Lauer did the interview with his trademark toughness and maybe even a little more mustard, given that Lochte played him earlier in the week. He asked all the right questions. But there are still plenty of others to ask, just not to Lochte.

Why did a security guard pull a gun on a guy who took down a poster? (Remember, the destroyed bathroom story has proved as reliable as Lochte's "gunpoint.") And why was everyone cool with Jimmy Feigen essentially getting shaken down by the courts for $11,000 in order to get out of Brazil? That's not justice, that's robbery at gavel-point.

There was so much hand-wringing, contrived empathy, pearl-clutching and self-pity from those offended anyone would dare fabricate a crime in a crime-ridden city. But did the initial so-called crime really merit that response? Guns? That's been overshadowed in the brouhaha. So was the fact that an Olympic athlete was actually robbed at gunpoint days after the Lochte tale broke. This is no defense of Lochte, by any means (I'm Team Roker), just a caution that there's far more to this tale than the convenient "ugly American" narrative many couldn't wait to tell.

Rio proved everybody wrong and ran a perfectly fine Olympics. Maybe it was slightly disorganized and sparsely attended, but it was no disaster. Pulling it off was going to be the host's legacy, not anything Ryan Lochte said. No, The bigger insult was to all the athletes who had their performances overshadowed by LochtMess.

Helen Maroulis won the first-ever wrestling gold for an American woman, upsetting a Japanese legend who'd lost two international matches in her 18-year career. When asked about whether she was disappointed that the focus of the media was elsewhere Maroulis said, matter-of-factly and without irritation, "if they covered Ryan Lochte over my match, well, I think that’s a poor decision on their part." And in the moment that felt most symbolic of Lochte's pathetic, attention-grabbing sham, Matthew Centrowitz became the first American to win the 1500m in 108 years and the live televised victory was immediately succeeded by the first snippet of the Lauer-Lochte sitdown.
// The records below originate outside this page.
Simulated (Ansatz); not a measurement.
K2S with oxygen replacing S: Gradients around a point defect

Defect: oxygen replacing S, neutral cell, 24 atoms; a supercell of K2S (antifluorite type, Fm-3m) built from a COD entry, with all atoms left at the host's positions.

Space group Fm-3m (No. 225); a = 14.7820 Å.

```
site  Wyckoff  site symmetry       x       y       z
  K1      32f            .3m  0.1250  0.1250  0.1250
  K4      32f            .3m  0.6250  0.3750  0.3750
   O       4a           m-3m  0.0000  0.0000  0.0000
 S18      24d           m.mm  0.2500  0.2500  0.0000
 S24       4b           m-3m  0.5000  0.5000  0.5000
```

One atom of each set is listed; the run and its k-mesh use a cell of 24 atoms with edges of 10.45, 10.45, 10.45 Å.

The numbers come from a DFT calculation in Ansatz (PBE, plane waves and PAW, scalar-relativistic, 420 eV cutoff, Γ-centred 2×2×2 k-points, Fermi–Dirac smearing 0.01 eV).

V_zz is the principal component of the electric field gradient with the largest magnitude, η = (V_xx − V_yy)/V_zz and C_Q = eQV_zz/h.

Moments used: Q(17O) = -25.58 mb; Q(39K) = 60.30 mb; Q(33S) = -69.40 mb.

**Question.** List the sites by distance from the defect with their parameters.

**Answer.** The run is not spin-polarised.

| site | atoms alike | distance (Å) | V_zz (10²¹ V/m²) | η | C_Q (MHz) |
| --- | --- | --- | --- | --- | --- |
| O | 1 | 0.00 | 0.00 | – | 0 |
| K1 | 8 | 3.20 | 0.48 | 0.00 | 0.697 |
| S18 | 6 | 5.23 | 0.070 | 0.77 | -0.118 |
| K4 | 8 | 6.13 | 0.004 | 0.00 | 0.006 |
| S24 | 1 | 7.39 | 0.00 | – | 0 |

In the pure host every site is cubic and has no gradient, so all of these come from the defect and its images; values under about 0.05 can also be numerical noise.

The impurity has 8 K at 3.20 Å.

With the requisite, soft-lit television apology complete, this seemingly endless story is finally entering its final stage — still less than a week after it began. Now that it's done, what was a salacious tabloid story custom-built for the world's biggest media gathering now seems like a poor man's Nancy vs. Tonya. I think the saga's place in Olympic history will be smaller than most expect.

Near the start of the interview, Lauer asked the question everybody had been dying to know all week. Why? Why tell the story? Why continue to lie about it? Why not step up to bail out his teammates — both college kids — who were stuck in Brazil because of him? Why?

"I don't know," he said.

It was the first believable thing he's said all week.